We walked across a jazz ensemble jazzing away on 67th street. It was a mellow tune in contrast with the breezy playful summer day, but there was mischievousness about it, a lack of seriousness in the way the trio made fun of themselves. And I suppose that’s why Nine made good company, because it was in contrast with my life, my inner fascination with the weighty concerns of a twentysomething. She pokes fun, she mocks, she reduces the complexities of the structural problems of my quarter-life while exaggerating and enlarging them so. There’s an irreverent spirit that tugs Nine along; a sense of self-deprecation among her complaints, but it is through her complaints that I see my own complaints for what they are (oddly important only to me), and in that way, her ministrations jolts my sensibilities and gives me that glorious creative destruction/ordered chaos that moves me to act. I know.

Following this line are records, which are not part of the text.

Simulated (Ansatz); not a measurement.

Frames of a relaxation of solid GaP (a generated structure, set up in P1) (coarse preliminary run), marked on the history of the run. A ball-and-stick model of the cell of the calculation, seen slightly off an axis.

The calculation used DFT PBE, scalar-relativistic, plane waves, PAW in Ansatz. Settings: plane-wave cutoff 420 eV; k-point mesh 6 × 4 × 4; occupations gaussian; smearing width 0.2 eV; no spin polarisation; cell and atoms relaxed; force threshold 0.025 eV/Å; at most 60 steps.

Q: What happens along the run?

The sun continued his descent, arching slowly so over the tiny people below. The park seems emptier now, lighter, and even a little slower. I wonder what next week will be like. I’ll be in the park on Sunday again, but the differences of the days ahead when matched with the days of now are stunning. I’ll be in the same park, the same patch of worn lawn—I’ll pass the same people groups of rollerbladers and families and couples, the baseball games and the hot dog stands, and I’ll be writing again, hopefully. But today, with all of its similarities to past days and future days, is singular because of minutiae, of the events and people leading up to this moment, because of expectations about the hours ahead, and because of the realizations of now. Deep stuff, huh?

Monday, July 07, 2003

Matt's wedding was great. Makes me wanna go and get hitched. Ehh. Maybe not, but I'm happy for him. And her. It's been a while since I've been happy for anyone truly. I'm surprised he still have the cognition to go through the ceremony after three nights of poker and scotch... In any case, I did meet his kid cousins, boys who totally reminded me of, well, myself when I was goofy and crazy.




Sunday, July 06, 2003

Starched white coats and neat black bowties greeted me as I sat down at Newark’s Sullivan’s steakhouse. Forty minutes to spare before the plane takes off. Busy servers paced back and forth, dragging aromas of grilled steaks and sautéed onions, of butter and pepper across the brightly lit room; they walked stiffly with trays of crab cakes and lemon drenched grouper and steamed lobster on upturned hands. A Latino girl with streaked hair cleared finished tables with sincere briskness. A middle aged couple sat across from me, poking their salad gingerly and looking beyond the vast windows towards the lumbering 737s making their way towards the grey takeoff strip. Their Vuitton bags sat stranded in the aisle, leaning against each other like a bored monument to tired travelers. Behind them sat two hotshots in grey pinstriped suits. One was gesturing jerkily, stabbing at his french fries while delivering rapid-fire commands into his PDA cell phone. His partner stared straight ahead blankly while he sipped a beer, fingering his cufflinks. Their shoes were amazingly polished. I was the only one wearing a t-shirt.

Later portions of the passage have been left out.